The Best of 1980 - 1990 (1998)


 
1. Pride (In the Name of Love) 2. New Year's Day 3. With or Without You 4. I Still Haven't Found What I'm Looking For 5. Sunday Bloody Sunday 6. Bad 7. Where The Streets Have No Name 8. I Will Follow 9. The Unforgettable Fire 10.Sweetest Thing 11.Desire 12.When Love Comes To Town 13.Angel of Harlem 14.All I Want is You




 

Some bands are made for greatest hits packages. Others, like U2, aren’t. It’s not a question of merit—this was, after all, one of the most consistently excellent bands of their era, and the first ten years of their recording career yielded more than enough material to justify a retrospective. But therein lies the problem: nearly everything they released during that period was of such uniformly high quality that distilling it down to a single disc feels less like a celebration and more like an act of subtraction.

The tracks are all here—at least the ones you’d expect. Pride (In the Name of Love), Sunday Bloody Sunday, With or Without You, I Still Haven’t Found What I’m Looking For, New Year’s Day, and so on. They are, without exception, iconic. But what’s missing isn’t the hits—it’s the atmosphere. U2 was never a band that made singles in isolation. Their albums were built to be experiences—cohesive journeys of sound and spirit—and lifting songs out of context only highlights how much of that atmosphere is lost.
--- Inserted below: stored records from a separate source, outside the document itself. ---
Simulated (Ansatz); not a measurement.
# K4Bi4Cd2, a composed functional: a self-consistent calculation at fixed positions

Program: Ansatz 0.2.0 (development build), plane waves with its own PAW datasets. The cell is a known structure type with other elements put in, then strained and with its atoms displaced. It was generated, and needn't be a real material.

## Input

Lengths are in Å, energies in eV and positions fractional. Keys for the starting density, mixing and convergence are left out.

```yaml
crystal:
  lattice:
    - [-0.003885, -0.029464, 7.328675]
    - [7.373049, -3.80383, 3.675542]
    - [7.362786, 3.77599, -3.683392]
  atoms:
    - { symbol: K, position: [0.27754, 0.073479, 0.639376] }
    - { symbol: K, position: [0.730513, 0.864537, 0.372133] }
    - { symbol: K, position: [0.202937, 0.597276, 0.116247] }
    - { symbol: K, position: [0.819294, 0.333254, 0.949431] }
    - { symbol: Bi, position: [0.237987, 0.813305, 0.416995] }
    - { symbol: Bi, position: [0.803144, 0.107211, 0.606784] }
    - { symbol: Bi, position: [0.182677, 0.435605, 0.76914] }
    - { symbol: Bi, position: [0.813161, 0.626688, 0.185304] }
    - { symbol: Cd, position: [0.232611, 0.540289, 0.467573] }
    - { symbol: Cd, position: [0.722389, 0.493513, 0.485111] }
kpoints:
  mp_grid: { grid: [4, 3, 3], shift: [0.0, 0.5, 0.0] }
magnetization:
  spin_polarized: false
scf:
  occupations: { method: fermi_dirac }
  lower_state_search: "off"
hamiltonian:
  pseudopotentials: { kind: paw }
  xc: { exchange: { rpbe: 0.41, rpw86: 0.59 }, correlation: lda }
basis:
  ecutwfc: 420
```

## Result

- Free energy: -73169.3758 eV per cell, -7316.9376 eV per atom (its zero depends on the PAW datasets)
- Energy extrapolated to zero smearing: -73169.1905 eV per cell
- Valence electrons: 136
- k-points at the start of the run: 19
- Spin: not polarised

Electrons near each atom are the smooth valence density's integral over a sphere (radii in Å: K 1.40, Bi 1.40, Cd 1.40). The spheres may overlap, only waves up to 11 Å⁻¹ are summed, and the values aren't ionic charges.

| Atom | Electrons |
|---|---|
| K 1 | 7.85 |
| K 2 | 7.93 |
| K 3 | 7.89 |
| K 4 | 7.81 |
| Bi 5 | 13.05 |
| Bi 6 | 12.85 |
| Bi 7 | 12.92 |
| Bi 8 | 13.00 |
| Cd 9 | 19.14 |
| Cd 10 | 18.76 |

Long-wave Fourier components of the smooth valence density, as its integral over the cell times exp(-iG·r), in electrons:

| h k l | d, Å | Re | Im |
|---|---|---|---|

To complicate matters further, the band’s sonic evolution over the decade was considerable. From the anxious post-punk clatter of Boy to the wide-screen spiritualism of The Joshua Tree, and then on to the Americana experiments of Rattle and Hum, their arc was anything but smooth. Compressing that into 14 tracks makes the whole thing feel lopsided. The stylistic gear-shifts are too abrupt, the transitions too jarring.

Then there’s the strange decision to cluster the Rattle and Hum material—four tracks in total—at the very end, almost like an afterthought. The sequencing isn’t chronological, and the result is a closing stretch that feels oddly detached from the rest of the album’s flow.

The one previously unreleased track, The Sweetest Thing, was dusted off and re-recorded for the occasion. Whether it was ever intended to be a single remains unclear, but its presence here feels both welcome and slightly suspect. It’s a fine track—charming, melodic, undeniably U2—but so were dozens of others that didn’t make the cut. One could argue that its inclusion is less about legacy and more about marketing.

To be fair, for the casual listener, this collection functions well enough. It’s a concise primer on a decade of brilliance. But longtime fans will likely find themselves pining for the full albums instead—each one more complete, more immersive, more honest to the band's restless, ever-shifting vision.

Note: A two-disc edition exists, padded out with B-sides. It’s a marginally better proposition, if only because it captures some of the lesser-heard edges of the band’s early years. But ultimately, U2 was always an album band—and this package, though tidy, can’t help but feel like a compromise.